Today is Friday, the most wonderful day of the week for music lovers because it’s the day when new albums are released. We want to start celebrating Fridays with our fellow music lovers in the best way we can think of: highlighting some of today’s new releases. This initial installment has a twist in that all three featured acts have concerts coming up this fall in Madison. Do your homework so you’re not the only dork who doesn’t know the lyrics come show time.
Deer Tick
Deer Tick Vols. 1 and 2 (Partisan)
John McCauley has always been a diverse songwriter, alternating tender acoustic moments with barroom shit-kickers, and all of them are good. So I’d imagine it’s tough for McCauley and his Deer Tick bandmates to have to leave anything on the cutting room floor. With Deer Tick, the band’s new two-volume affair, no song gets left behind.
Vol. 1 is Deer Tick unplugged — 10 new stark, moving tunes that showcase not just McCauley’s but also guitarist Ian O’Neil’s and drummer Dennis Ryan’s skills as songwriters. Deer Tick has always had an unsung, The Band-like aesthetic in which everyone contributes, and like the Band it turns out they’re all pretty good at it.
The other thing Deer Tick is really good at is writing big, rowdy rock songs to get drunk to, and that brings us to Vol. 2, the Incredible Hulk to Volume 1’s Bruce Banner. It’s 10 more treatment-bound bangers that will remind you why Deer Tick is one of the best live bands on the planet.
Deer Tick plays the Majestic on Oct. 19.
Foo Fighters
Concrete and Gold (RCA/Roswell)
The Foos are a band that needs no introduction. They’re one of the most popular rock bands on the planet and have been since the mid-1990s. Even before that, Dave Grohl was in Nirvana, so the dude’s been in the industry pretty much his whole life. Accordingly, he’s had to deal with growing up and older in the public eye, so when it came time for him to reflect on lost youth on Concrete and Gold, he does it in a different way than, say, buying a motorcycle.
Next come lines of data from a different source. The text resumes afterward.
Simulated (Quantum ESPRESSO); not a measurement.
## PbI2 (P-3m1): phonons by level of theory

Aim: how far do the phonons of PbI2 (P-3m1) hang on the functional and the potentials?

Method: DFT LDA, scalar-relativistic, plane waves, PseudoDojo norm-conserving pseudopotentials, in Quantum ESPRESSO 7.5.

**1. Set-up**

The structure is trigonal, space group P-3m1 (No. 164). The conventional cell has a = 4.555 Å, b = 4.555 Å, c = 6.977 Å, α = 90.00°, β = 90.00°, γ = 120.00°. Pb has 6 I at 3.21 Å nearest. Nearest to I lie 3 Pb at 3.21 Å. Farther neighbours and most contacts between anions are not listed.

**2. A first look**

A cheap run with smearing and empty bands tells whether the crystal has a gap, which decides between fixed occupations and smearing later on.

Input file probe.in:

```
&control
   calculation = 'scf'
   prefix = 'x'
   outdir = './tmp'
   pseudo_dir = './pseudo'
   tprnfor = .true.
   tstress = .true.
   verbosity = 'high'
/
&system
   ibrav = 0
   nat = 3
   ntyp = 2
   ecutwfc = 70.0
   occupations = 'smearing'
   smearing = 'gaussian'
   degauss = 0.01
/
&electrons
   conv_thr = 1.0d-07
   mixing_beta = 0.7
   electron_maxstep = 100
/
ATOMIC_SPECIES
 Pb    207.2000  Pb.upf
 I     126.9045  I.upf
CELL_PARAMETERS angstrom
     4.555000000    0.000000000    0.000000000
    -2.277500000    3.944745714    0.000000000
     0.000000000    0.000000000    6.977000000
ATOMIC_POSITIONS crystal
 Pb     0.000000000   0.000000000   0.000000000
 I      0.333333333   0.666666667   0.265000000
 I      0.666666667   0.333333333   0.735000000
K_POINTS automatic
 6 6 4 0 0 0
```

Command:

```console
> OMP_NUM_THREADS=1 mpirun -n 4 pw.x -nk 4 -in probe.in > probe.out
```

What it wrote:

Grohl has described Concrete and Gold as being “Motörhead’s version of Sgt. Pepper,” which is not only an incredibly Dave Grohl thing to say but also a pretty apt description of the album if the driving-yet-lush single “The Sky is a Neighborhood” is any indication. The new album also features a host of guest appearances, including people you’d expect to hear on a Foo Fighters album (Paul McCartney, The Kills’ Alison Mosshart) and ones you wouldn’t (Boyz II Men’s Shawn Stockman, Justin Motherfuckin’ Timberlake). Count us in.
Foo Fighters headline the Kohl Center on Nov. 8.
Open Mike Eagle
Brick Body Kids Still Daydream (Mello Music Group)
Open Mike Eagle has a wry wit and childlike sense of wonder that sets him apart from many other rappers. That’s always shown through in his music, on albums like Dark Comedy and Hella Personal Film Festival.
His latest, Brick Body Kids Still Daydream, is set to be another ambitious capstone in the emcee’s oeuvre. A concept album about a Chicago housing project (Robert Taylor Homes) that was torn down in 2007, it tells the story of years of economic and social divide and uses the imagery of stuff like mythological pyramids and iron knights.
Eagle recently had his live show The New Negroes (co-hosted with stand-up Baron Vaughn) picked up by Comedy Central. He plays High Noon Saloon on Sept. 20, so don’t miss the chance to see him live before he’s selling out, like, Radio City Music Hall and shit.